Implementation of the good conduct credits started on May 1, and the others are will take effect on August 1. The new parole consideration process for non-violent offenders is slated to go into effect on July 1.

The CDCR has the ability to revoke good conduct, milestone completion, and rehabilitative achievement credits over disciplinary infractions and rules violations, but educational merit credits cannot be revoked for disciplinary reasons. All inmates, with the exception of those on Death Row and those sentenced to life without the possibility of parole, are eligible to receive credits under Proposition 57.

While most of these changes have yet to take effect, some legal observers are already hoping Proposition 57 will help reduce prison overcrowding and the overuse of prisons as punishment rather than rehabilitation programs, although they believe it will take time.

“I think it’s just the nature of policy reform work and that happens in incremental stages,” said Eric Henderson, the technology and administrative specialist at The Ella Baker Center, an Oakland-based group that advocates against the overuse of incarceration and the criminalization of people of color. “Similar to Proposition 57, when Proposition 47 passed, it didn’t do everything that folks wished it would do. But it’s definitely a step in the right direction to reform that’s needed, and we’re feeling similarly about Proposition 57.”
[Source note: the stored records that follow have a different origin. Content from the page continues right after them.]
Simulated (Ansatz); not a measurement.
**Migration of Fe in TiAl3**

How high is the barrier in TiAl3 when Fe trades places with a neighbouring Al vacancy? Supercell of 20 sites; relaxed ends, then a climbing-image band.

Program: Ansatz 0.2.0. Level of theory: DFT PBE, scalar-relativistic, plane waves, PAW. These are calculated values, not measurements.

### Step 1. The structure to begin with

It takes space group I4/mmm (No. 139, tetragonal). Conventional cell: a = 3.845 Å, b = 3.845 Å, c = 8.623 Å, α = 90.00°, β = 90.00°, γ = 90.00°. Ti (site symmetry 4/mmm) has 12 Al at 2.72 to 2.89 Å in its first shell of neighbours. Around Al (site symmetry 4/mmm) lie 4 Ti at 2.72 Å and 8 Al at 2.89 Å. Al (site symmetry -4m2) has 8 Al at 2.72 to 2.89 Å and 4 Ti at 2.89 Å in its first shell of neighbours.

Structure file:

Voters passed Proposition 47 in November, 2014. It reduced a short list of felonies to misdemeanors; these included some drug possession charges as well as charges for petty theft, forging and bad check writing for amounts under $950. It was also intended as a way to ameliorate overcrowding by allowing earlier release for non-violent offenders.

But since the passage of Proposition 57, others are raising concerns about allowing inmates who’ve committed certain crimes to be eligible for access to the parole board. Following its passage, State Senator Patricia Bates (R-Laguna Niguel) authored Senate Bill 75, which would expand the definition of violent felonies to include human trafficking involving a minor, assault with a deadly weapon, domestic violence and rape of an unconscious person, vehicular manslaughter, arson of property, and solicitation to commit murder, among other crimes.

Unlike non-violent offenders, former violent offenders are unable to go before the before parole board to present evidence that they have been rehabilitated. Bates argued that if Proposition 57 allowed the release of people convicted of these crimes, a public safety issue could arise.

“I do not understand how anyone can say with a straight face that crimes such as assault with a deadly weapon on law enforcement should continue to be considered ‘non-violent.’ People who commit the crimes covered by Senate Bill 75 deserve to be in prison longer because of the physical and emotional harm they inflict on victims,” said Bates during an April, 2017, state senate hearing.

SB 75 was voted down in the senate’s Public Safety Committee in April but is eligible to be reconsidered in January, 2018.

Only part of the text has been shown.